50% Change in Board of Organisations who applied prior to 27.12.1996
As discussed above, that after 27.12.1996, all organisations applying or registration are required to give an undertaking which, among other conditions, specifies that foreign contributions, specifies that foreign contribution should not be accepted if more than 50% of office bearers, as were mentioned in the application for registration are changed or replaced. But the organisations who had applied before 27.12.1996 and were registered, are not bound by any such undertaking. The undertaking is a part of Form FC-8 and nothing in this regard has been mentioned in the FCRA. Therefore, those organisations who are not signatory to such undertaking are legally not bound by the clauses of the undertaking.The undertaking in the earlier form did not have the clause of change in more than 50% of office bearers. In the absence of any specific provision in the FCRA, the undertaking given in Form FC-8, does not create any mandatory obligation on the older organisations. But, the intent of the statute is very clear that it does not appreciate comprehensive changes in the governing structure. Therefore, it is desirable that, even the organisations who applied and were registered prior to the coming into effect of new Form FC-8 should also inform the FCRA authorities regarding the changes in excess of 50% of the office bearers. But, the new organisations are bound under a legal obligation and therefore, should not under any circumstances accept foreign funds without prior permission.

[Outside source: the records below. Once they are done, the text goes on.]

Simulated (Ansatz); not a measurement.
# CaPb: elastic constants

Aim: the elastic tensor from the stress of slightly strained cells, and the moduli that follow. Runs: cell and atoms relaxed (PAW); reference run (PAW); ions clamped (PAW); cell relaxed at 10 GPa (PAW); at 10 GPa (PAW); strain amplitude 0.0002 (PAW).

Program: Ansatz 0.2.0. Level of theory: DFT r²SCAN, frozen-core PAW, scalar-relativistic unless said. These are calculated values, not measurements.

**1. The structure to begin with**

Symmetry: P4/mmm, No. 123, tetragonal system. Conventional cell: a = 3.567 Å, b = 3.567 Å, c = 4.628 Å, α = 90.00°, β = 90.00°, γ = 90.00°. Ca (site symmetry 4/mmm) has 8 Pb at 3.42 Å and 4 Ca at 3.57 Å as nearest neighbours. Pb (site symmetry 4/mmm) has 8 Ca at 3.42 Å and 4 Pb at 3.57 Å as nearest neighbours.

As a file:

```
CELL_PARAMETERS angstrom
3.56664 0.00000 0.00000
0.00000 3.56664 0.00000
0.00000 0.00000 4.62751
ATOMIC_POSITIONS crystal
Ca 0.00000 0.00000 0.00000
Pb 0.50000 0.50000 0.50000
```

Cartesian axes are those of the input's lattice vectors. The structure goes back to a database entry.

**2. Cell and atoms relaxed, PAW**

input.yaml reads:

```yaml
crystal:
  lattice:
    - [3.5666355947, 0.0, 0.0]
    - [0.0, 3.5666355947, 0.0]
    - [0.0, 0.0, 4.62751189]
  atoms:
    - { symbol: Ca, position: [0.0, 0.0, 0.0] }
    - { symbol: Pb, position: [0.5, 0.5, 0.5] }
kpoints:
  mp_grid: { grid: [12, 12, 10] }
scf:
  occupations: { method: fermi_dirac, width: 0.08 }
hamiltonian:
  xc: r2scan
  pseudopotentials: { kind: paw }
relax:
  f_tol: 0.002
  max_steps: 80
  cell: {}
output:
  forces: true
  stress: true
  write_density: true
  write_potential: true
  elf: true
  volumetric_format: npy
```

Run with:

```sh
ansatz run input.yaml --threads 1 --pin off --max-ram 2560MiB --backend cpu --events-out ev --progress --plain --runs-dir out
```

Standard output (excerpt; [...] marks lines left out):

Whether form can provide for a limitation
It has been debated in several case laws whether direction by virtue of a Form can create legally mandatory obligation on the assessee. Many High Courts held that a limitation provided under a Form was beyond the scope of the Act and therefore not tenable. But, recently the Supreme Court in CIT v. Nagpur Hotel Owners Association (2001)247 ITR 201, discussed this issue in context of filing of Form 10, under Income Tax Rules for accumulation under section 11(2) of the IT Act. The Court reversed the order of the High Court holding that condition prescribed in a Form can also be of mandatory and binding in nature, if the purpose and the scheme of the pertaining Act is threatened to be defeated. Some observations of the Court are as under :
“Therefore, even assuming that there is no valid limitation prescribed under the Act and Rules even then, in our opinion, it is reasonable to presume that the intimation required under section 11 has to be furnished before the assessing authority completes the concerned assessment because such requirement is mandatory and without the particulars of this income, the assessing authority cannot entertain the claim of the assessee under section 11 of the Act, therefore, compliance with the requirement of the Act will have to be any time before the assessment proceedings. Further, any claim for giving the benefit of section 11 on the basis of information supplied subsequent to the completion of assessment would mean that the assessment order will have to be reopened. In our opinion, the Act does not contemplate such re-opening of the assessment. In the case in hand it is evident from the records of the case that the respondent did not furnish the required information till after the assessments for the relevant years were completed.”